Days 43 & 44 of my cycling journey – June 12-13, 2022
On a most beautiful day I cycled on a dyke along the Vistula to Oswiecim. Serene cycling, with a short excursion into the hills beyond the river transposed me into a mood of absolute content. Contrasting to this peace of mind was the following day’s visit to perhaps the most gruesome place on this earth, a place Germans called Auschwitz.
Sometimes there are days when cycling is so beautiful that it transposes you into a mood of absolute contentment. You cycle and you look around you in wonder and in admiration of the splendour the landscape has to offer. This happened to me on the day when I left Krakow and went for my ride to Oswiecim. Cycling mostly on a dyke along the Vistula, made for a tranquil cycling experience with no noticeable exertions due to hills and the lovely views of the floodplains of the Vistula and the hills beyond. Dotted with lovely churches or castles, these hills, in their intense shades of green, invited your eyes to constantly admire them and to appreciate the peacefulness of the moment. On the other side of the Vistula, one could just see the hazy, blue-grey shades of the Tatra mountains. In between the Vistula, in its meandering contour, much smaller now than two weeks ago, and with its floodplains sprinkled with the lighter greens of meadows and their typical river vegetation.
I was in cycling heaven. My navigation device, however, had a different perception and thought to include some work in the day’s cycling programme. For a while it sent me up the hills into the deep forests. Despite the exertions required to cycle up steep slopes and on grounds that were still soaked with the rains from the past days, it still was great, and it brought also a bit of shade, which I didn’t have on the dyke. Having had the perfect cycling day, I reached Oswiecim and settled into my guesthouse. I had planned to visit the Auschwitz I and Auschwitz II sites the next day in the morning before continuing further towards the Czech town of Ostrava.

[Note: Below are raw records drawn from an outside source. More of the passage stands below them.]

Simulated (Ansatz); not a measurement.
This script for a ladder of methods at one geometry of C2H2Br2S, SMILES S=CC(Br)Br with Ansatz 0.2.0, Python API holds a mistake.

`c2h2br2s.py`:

Nothing could have been of a higher contrast to the day before, than the day which shaped up to be a discontented experience from all perspectives. When getting up in the morning I got an automated emergency text message from the Polish Emergency Authorities, warning of heavy storms with torrential rains and possible electricity outings. The message also strongly suggested to seek shelter. Consequently, I tried to prolong my stay in the guesthouse, but I saw that my chances were slim when I looked out of my window and saw an entire busloads of German high school students waiting to get the go ahead to storm to their new rooms. As feared, the guesthouse was fully booked out and I had to find different accommodation. It wasn’t too difficult and after a while I was set up for the night and able to go and visit the place of horror, which was called Auschwitz.
Being born and raised in Germany, to a generation where perhaps not the parents but the grandparents were in their prime during the Nazi rule, has always had an unsettling effect on the ways I viewed the older generations. Perhaps influenced by the daily beatings of my class teacher, who had been a former non-commissioned officer in the SS, I always wondered how people can turn into sadistic beasts and how other, saner people, can allow that. For me going to Auschwitz and Auschwitz-Birkenau was to see what the generation of my grandparents (and great grandparents) had done, and allowed to be done, and that there is only a small difference between civilization and barbarism, the complete lack of the slightest human emotion of pity and compassion. This inhuman state of mind is perhaps best expressed by Hans Frank, the Governor-General of Poland situated in the Wawel Castle in Krakow, who said to his staff: “Gentlemen, I must ask you to rid yourself of all feelings of pity. We must annihilate the Jews wherever we find them and whenever it is possible.”
To see the Auschwitz concentration camp was disturbing, to say the least. The barracks with inhuman living conditions. Stepping through the gate with the sign “Arbeit macht frei” (work sets you free) slogan just shows the sadistic sarcasm. Nobody was getting freed here. The intend was to extract any ounce of energy the inmates body possessed for work, and for the inmates to die. When I saw barracks which had been labelled “Schonungstation” (recuperation unit) I felt complete and utter hatred for the cruel and merciless animals ordering that sarcastic joke. The inmates called it the “waiting room for the gas chamber”. Seeing the Auschwitz-Birkenau extermination camp let me experience the enormity of this atrocity. Approximately 1.3 million people were brought to Auschwitz and its side-camps. Of those roughly 1,.1 million died. The majority Jews, but also Polish, Soviet prisoners of war, Sinti and Roma and others. Surprisingly, only 800 SS personal from the 8000 who served there faced consequences. The rest disappeared, never to be bothered at all.
To see the barracks, the gas chamber, the execution square, the crematorium, the leftover baggage, the shoes of small children and the hair of those killed left a visible mark on my mind. It will stay in my memory as long as I live, and it reinforced my determination that I and others have the duty not to let anything like that happening again. Auschwitz has been burnt into my mind like the registration marks of the prisoners tattooed on their forearms.
Thanks for your blog, nice to read. Do not stop.
Thanks
Auschwitz is in Chekoslavakia … I must have known this but seeing the reference here I realize I really did not understand where it is. My wife’s grandmother often told us of her upbringing there but we did not understand the history back then. Auschwitz of course we all heard about but I never connected the dots.
Horrible … cruelty and barbarism are in our human history everywhere from the Christian Crusades to slavery and before and after and not that anything can excuse it but it exists even today.